Thanks, Alec — I enjoyed that.
I don't write any more… sadly, the many demands on my time mean that nothing gets past a few hastily typed notes in a Word document and a promise to myself to revisit them at some, likely entirely imaginary, future date. But, when I did…
"The good bits feel like they were written by someone else."
…Is entirely true. I remember (and very much miss) that feeling. Sometimes, the words literally pour onto the screen/page and you feel like you're watching someone else, another, much better, writer do the work and you're just along for the ride.

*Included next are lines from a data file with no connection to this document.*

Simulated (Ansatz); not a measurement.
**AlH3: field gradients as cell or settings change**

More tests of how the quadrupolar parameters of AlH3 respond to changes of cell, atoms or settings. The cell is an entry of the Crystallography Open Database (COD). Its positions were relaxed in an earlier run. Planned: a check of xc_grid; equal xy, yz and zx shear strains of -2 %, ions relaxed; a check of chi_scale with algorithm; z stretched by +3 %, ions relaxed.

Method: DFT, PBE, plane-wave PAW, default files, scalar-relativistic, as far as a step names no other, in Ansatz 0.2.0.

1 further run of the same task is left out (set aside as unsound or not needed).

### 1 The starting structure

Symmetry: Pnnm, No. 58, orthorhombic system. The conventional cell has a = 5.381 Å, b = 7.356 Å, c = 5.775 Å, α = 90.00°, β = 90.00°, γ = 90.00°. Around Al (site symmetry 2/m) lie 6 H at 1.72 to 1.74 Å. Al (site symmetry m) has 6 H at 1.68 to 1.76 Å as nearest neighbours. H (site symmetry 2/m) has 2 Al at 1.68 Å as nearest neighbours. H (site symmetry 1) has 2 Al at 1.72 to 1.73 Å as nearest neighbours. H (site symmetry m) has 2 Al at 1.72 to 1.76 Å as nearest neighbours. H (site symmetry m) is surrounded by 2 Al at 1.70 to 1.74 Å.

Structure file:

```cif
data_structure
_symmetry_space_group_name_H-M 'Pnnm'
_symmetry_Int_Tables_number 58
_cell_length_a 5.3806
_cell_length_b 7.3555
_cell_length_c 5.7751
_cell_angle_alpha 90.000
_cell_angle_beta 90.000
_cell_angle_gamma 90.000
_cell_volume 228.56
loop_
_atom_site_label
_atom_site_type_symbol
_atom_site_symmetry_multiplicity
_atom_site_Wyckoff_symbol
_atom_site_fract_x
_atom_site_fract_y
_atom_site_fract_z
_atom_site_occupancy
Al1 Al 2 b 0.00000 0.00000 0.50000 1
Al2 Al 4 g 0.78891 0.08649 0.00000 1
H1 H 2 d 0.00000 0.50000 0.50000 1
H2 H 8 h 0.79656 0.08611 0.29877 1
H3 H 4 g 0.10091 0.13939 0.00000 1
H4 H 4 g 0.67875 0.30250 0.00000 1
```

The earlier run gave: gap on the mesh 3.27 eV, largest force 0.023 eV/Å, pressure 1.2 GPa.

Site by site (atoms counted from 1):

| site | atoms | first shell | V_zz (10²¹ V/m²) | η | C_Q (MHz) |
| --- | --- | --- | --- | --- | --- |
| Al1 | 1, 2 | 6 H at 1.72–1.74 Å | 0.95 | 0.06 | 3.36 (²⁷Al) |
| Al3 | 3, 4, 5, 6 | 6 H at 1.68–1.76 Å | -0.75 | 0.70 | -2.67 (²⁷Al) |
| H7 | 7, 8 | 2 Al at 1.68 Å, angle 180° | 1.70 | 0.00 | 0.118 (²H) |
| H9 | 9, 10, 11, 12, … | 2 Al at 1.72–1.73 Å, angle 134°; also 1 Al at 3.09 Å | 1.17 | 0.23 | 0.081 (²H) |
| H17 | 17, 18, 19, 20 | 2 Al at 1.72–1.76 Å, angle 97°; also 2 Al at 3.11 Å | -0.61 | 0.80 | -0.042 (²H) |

Doubly so back when I did comics, because 1) you didn't get to see the finished product until the comps arrived, so every choice made by the artist and letterer was fresh to you, and 2) the lead time was long, I mean many months between getting the sign-off on a script and seeing the final product. The feeling of "Did I write that?" was often very strong.
Back in the mid-00s, I wrote a complete SF novel (couldn't sell it, which was the point at which I discovered that writing a novel and selling one are two very different skillsets) and when I reached a pivotal point where two character fought, I discovered that the no-score-draw I'd got in my rough plot outline didn't work with the level of antagonism that had emerged in the writing of the story up to that point.
I realised that these guys would absolutely do their level best to kill each other and, given their proficiency at violence, it would be completely unbelievable if one them didn't end up dead. At that point, the Internal Editor chipped in, asking, "Well, do you want to go back and re-write all their interactions, making them a lot less interesting, or can you get the plot across the finish line if one of these guys doesn't make it…?" Turned out, I could, and the final race to the end was more exciting for it… if a lot trickier to write.